China has a new plan for judging the safety of generative AI—and it’s packed with details
Last week we got some clarity about what all this may look like in practice.
On October 11, a Chinese government organization called the National Information Security Standardization Technical Committee released a draft document that proposed detailed rules for how to determine whether a generative AI model is problematic. Often abbreviated as TC260, the committee consults corporate representatives, academics, and regulators to set up tech industry rules on issues ranging from cybersecurity to privacy to IT infrastructure.
Unlike many manifestos you may have seen about how to regulate AI, this standards document is very detailed: it sets clear criteria for when a data source should be banned from training generative AI, and it gives metrics on the exact number of keywords and sample questions that should be prepared to test out a model.
Matt Sheehan, a global technology fellow at the Carnegie Endowment for International Peace who flagged the document for me, said that when he first read it, he “felt like it was the most grounded and specific document related to the generative AI regulation.” He added, “This essentially gives companies a rubric or a playbook for how to comply with the generative AI regulations that have a lot of vague requirements.”
It also clarifies what companies should consider a “safety risk” in AI models—since Beijing is trying to get rid of both universal concerns, like algorithmic biases, and content that’s only sensitive in the Chinese context. “It’s an adaptation to the already very sophisticated censorship infrastructure,” he says.
So what do these specific rules look like?

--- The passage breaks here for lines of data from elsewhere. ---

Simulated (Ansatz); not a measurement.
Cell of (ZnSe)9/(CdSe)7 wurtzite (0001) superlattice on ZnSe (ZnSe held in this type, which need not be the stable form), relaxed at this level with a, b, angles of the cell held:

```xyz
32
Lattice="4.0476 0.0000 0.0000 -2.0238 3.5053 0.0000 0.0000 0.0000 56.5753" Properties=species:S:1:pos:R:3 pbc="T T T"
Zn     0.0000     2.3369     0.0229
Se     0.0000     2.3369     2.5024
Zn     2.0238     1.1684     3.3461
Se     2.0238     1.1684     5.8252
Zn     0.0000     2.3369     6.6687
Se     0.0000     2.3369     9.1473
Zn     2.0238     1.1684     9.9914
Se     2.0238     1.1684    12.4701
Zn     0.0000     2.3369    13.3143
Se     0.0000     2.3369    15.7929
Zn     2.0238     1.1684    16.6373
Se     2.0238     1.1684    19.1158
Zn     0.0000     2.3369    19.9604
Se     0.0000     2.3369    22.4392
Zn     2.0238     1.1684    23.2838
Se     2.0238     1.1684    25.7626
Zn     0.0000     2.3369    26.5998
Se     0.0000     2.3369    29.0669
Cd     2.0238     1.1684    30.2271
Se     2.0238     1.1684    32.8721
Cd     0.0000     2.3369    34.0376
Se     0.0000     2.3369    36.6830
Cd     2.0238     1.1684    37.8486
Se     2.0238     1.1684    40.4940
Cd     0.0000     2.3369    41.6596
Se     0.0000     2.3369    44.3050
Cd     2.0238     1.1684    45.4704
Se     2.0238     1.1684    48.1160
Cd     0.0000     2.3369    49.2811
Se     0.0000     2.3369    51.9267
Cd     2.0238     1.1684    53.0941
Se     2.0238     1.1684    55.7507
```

On training: All AI foundation models are currently trained on many corpora (text and image databases), some of which have biases and unmoderated content. The TC260 standards demand that companies not only diversify the corpora (mixing languages and formats) but also assess the quality of all their training materials.
How? Companies should randomly sample 4,000 “pieces of data” from one source. If over 5% of the data is considered “illegal and negative information,” this corpus should be blacklisted for future training.